Federal Court Restores School Mental Health Funding for New Mexico
A federal judge ordered the U.S. Education Department to resume funding school based mental health services for more than 5,000 New Mexico students, reversing a decision that had ended multi year grants. The ruling restores support for counselors in high need schools, a move that could be particularly important for rural and tribal districts that rely on federal dollars for student behavioral health care.

A federal court ruling this month requires the U.S. Education Department to restart consideration of renewals for multi year grants that placed mental health counselors in high need schools, a decision that restores access to services for more than 5,000 students in New Mexico. New Mexico Attorney General Raúl Torrez announced the outcome on Monday, noting he was one of 18 state attorneys general who sued the department after its late April decision to stop the grant program.
U.S. District Judge Kymberly Evanson of the Western District of Washington granted plaintiffs motion for summary judgment on December 19. The judge ruled that the Education Department acted unlawfully by discontinuing the multi year grants on the basis that the program reflected "the prior Administration's priority preference." The order directs the parties to agree on a timeline for the department to legally consider each grant recipient's renewal application.
The grant program was created after the 2022 Uvalde school shooting and funded by Congress with the goal of placing thousands of counselors in schools nationwide. Early evaluations showed promising signs, with a National Association of School Psychologists study finding initial improvements in schools that received staff through the program. New Mexico leaders including U.S. Senator Martin Heinrich and Attorney General Torrez welcomed the court decision.
For McKinley County families and schools the ruling matters immediately. The restoration of funding could mean that counselors who had been supported by the federal grants will return to classrooms, or that programs paused while renewals were unresolved can be revived. Rural and tribal schools that partner with cooperatives and districts in New Mexico were among those most at risk when the department halted the multi year grants, and the court order offers a path to restore services that many students depend on for crisis response, behavioral supports, and ongoing mental health care.

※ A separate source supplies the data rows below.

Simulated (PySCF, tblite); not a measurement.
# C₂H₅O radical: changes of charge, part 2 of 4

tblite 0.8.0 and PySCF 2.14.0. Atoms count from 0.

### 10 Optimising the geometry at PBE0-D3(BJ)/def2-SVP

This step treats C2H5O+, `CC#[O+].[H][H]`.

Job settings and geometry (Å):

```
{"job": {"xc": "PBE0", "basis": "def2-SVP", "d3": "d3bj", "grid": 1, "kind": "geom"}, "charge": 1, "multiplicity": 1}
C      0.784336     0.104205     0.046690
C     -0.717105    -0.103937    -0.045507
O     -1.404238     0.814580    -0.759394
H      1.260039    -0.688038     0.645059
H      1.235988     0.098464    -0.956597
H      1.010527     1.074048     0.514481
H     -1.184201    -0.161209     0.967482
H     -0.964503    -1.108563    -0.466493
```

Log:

The decision also highlights broader policy issues. Reliance on competitive federal grants can leave essential student services vulnerable to political shifts, and rural and tribal communities often lack the local tax base to sustain those services without outside funding. Local officials and school leaders will now need to monitor the department's timeline for renewal reviews, plan for staff recruitment and retention, and press for stable funding streams so that mental health services remain available to students across McKinley County.